Ostrich

DEFINITION of 'Ostrich'

A colloquial term that refers to the tendency of certain investors to ignore bad news that can affect their investments. In the investment context, "ostrich" is based on the popular misconception that when this large bird senses danger and cannot run away, it buries its head in the sand. Similarly, investors who exhibit ostrich-like behavior prefer to ignore negative news, which could have a significant impact on their investment portfolios, in the hope that the problem will simply go away. While this is an extremely passive approach to investing, it should be noted that the ostrich effect is not exhibited only by passive investors, but by active investors as well.

BREAKING DOWN 'Ostrich'

An ostrich does not actually bury its head in the sand when confronted by danger, but flops to the ground and remains motionless. This passive behavior exacerbates the danger faced by the ostrich, since it becomes an easy target for a predator who is not fooled by this feeble attempt to play dead.

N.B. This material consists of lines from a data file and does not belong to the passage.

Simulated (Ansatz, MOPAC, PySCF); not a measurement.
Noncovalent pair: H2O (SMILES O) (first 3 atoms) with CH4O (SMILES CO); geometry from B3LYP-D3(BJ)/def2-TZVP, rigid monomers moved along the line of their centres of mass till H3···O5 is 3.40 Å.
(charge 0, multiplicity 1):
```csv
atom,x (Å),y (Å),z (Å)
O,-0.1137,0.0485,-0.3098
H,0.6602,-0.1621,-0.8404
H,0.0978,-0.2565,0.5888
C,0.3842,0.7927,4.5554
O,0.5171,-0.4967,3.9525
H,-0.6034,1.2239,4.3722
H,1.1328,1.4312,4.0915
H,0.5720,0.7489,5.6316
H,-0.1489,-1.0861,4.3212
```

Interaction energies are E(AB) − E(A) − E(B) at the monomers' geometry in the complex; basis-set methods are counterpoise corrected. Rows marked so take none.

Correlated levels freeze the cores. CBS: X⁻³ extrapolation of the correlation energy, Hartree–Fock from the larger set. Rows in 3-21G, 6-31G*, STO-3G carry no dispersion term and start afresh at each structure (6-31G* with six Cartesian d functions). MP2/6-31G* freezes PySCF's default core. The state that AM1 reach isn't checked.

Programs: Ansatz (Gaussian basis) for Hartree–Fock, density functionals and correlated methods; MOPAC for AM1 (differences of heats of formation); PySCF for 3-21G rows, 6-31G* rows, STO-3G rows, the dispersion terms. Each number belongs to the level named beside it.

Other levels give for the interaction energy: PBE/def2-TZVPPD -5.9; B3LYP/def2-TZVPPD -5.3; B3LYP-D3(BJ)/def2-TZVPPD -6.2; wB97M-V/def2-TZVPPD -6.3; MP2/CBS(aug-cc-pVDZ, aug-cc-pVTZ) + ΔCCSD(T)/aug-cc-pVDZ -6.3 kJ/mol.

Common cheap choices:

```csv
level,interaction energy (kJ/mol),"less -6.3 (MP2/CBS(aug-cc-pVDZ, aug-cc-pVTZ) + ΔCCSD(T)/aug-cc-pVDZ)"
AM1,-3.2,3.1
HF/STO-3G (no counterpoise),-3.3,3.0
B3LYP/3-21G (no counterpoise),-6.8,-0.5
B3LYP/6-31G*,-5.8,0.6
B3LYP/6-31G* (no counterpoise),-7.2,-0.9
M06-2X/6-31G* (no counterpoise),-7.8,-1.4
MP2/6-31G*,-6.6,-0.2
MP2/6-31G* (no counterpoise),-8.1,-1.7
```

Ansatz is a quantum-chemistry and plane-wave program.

Likewise, investors who act like ostriches when faced with market risk – which is unavoidable – or by stock-specific risk could see their investment losses multiply if they do not “get their heads out of the sand” and take remedial action. For example, investors who chose to ignore the barrage of bad news that accompanied the 2008-09 global bear market would have suffered declines of more than 50% in their equity portfolios. Although these steep declines occurred in a relatively short time period, they did not occur overnight. While an active investor may have been successful in escaping part of these losses by trimming equity exposure before the worst of the market declines, an ostrich investor would have simply ignored the news about the bankruptcies of financial institutions, the global credit crisis, etc. and stayed fully invested.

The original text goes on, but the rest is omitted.